By Bradley L. Zwilling, Brandy Krapf and Dwight D. Raab, University of Illinois

The Farm Financial Standards Council has identified several key measures to analyze the financial strength of a farm business. These measures are in the areas of:

  1. Liquidity
  2. Solvency
  3. Profitability
  4. Financial Efficiency


The averages for these key measures for 2,536 Illinois farm operators can be found in Table 1. These measures are also calculated by farm type. Due to the effects that weather and other outside factors may have on a farm business for any one year, it is better to monitor these measures over time and to identify trends than it is to rely too heavily on these measures for any one year when making business decisions.

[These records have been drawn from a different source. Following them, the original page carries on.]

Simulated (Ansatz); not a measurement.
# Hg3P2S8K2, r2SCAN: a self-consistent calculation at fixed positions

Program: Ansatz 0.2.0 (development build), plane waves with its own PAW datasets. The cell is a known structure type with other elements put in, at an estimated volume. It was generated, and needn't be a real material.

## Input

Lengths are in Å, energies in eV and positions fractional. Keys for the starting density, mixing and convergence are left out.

Lets' take the above four areas and consider the measures that can be used to analyze the financial strength of a farm business.

Liquidity

Liquidity is an assessment of a farm's ability to meet current cash-flow needs. The amount of working capital (current assets less current liabilities) and the current ratio (current assets divided by current liabilities) are two frequently used measures of liquidity. The median amount of working capital as of December 31, 2012 for the 2,536 farm operators was $396,050, up over $55,000 from $340,554 a year earlier. Hog farms had the greatest level of working capital, averaging $429,242, while dairy farms had the least, averaging $133,433. Most of the assets of a dairy farm--the dairy herd, buildings, and land--are noncurrent assets. The median current ratio for all the farms was 3.07, up from 2.76 a year ago. Grain farms recorded the highest (most healthy) current ratio, and beef farms the lowest. The 2012 current ratio was the highest for any year during the last 15 years.

Solvency

Solvency is a measure of the farm's overall financial strength and risk-taking ability. The average net worth of the 2,536 farm operators at the end of 2012 was $2,750,068, up from $2,287,223 the year before. Average farm and nonfarm incomes in 2012 were above family living requirements, thus enabling net worth increases. Increasing land values have also boosted the net worth of those operators who own land. Hog farms had the highest net worth, followed by grain farms, with dairy farms recording the lowest for this year.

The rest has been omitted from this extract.